New Hampshire Football Report

It’s still Knight time

Allen Lessels
UNH Insider

DURHAM – Trevor Knight, in his first season as starting quarterback for the University of New Hampshire football team, came on strong as last year progressed.

UNH coach Sean McDonnell and offensive coordinator and quarterbacks coach Ryan Carty are looking for continued improvement from the junior as spring football concludes, preseason camp opens in late July and the 2017 season begins.

“It’s the good thing about playing a young quarterback,” Carty said. “He got a lot of game-time reps last year. He got put in a lot of situations that were good for his development and good for our team’s development. Hopefully we can keep him healthy and keep him progressing the right way throughout spring and throughout fall camp. I don’t see any reason we shouldn’t expect a very good season from Trevor.”

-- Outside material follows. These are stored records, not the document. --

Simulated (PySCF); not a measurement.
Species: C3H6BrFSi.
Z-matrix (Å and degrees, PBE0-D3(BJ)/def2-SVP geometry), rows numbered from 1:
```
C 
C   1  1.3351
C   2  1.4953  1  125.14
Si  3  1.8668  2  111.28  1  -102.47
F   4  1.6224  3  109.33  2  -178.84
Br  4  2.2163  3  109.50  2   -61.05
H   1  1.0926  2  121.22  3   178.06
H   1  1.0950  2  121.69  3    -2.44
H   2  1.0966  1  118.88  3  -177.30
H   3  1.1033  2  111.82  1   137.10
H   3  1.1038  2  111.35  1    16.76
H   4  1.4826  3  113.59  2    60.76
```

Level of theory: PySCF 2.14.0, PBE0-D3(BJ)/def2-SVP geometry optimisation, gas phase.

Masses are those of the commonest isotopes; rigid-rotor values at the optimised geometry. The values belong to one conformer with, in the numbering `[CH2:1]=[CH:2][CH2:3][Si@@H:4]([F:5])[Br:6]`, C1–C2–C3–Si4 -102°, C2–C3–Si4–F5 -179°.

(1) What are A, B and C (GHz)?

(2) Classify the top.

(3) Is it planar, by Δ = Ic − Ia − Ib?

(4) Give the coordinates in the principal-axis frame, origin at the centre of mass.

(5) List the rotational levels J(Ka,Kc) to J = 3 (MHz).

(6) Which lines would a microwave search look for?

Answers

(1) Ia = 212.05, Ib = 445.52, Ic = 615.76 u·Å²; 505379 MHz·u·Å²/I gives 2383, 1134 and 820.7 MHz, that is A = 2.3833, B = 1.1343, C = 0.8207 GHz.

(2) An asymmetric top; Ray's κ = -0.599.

Spring football is nearing a close and wraps up with the annual Blue-White Spring Game on April 29 (noon) in Wildcat Stadium.

The 2017 season features a unique home opener, a “Thursday Night Throwdown” game against Maine on Aug. 31 at 7 p.m. UNH and Maine have traditionally, especially in recent years, played at the end of the season.

Knight competed with senior Adam Riese last year and won the starting job. The competition these days is for the backup job behind him.

Redshirt freshman Christian Lupoli has closed the gap on sophomore Ivan Niyomugabo in that race, McDonnell said this week. Redshirt freshman Will Pollard is the other quarterback on the roster.

“Hopefully by the end of spring, and in particular by the end of fall camp, we need a backup,” Carty said. “We’ll see how that all shakes out. . . . You look at the history of our quarterback position. There’s not many years where we’ve played one kid for 11 to 15 games. We’ve got to make sure we have some solid depth.”

McDonnell has been happy with Knight’s play so far this spring.

“Trevor’s been good,” he said. “I’m always wanting more from him, as you do from every starting quarterback. When he’s had time to throw the football, has had time to get it off, he knows where it’s going and has been accurate.”

There have been a few challenges for the quarterbacks this spring: Injuries have kept some of the team’s receivers sidelined at times, the offensive line is being rebuilt after losing three of last year’s starters to graduation and the offense is going against what looks like a promising defense.

Some of Knight’s improvement last year showed up in turnover numbers. He passed for 14 touchdowns and had 10 interceptions last season.

He threw for eight touchdowns, but also had eight interceptions in his first six games of the season. In his last six, he passed for six scores, but was intercepted twice.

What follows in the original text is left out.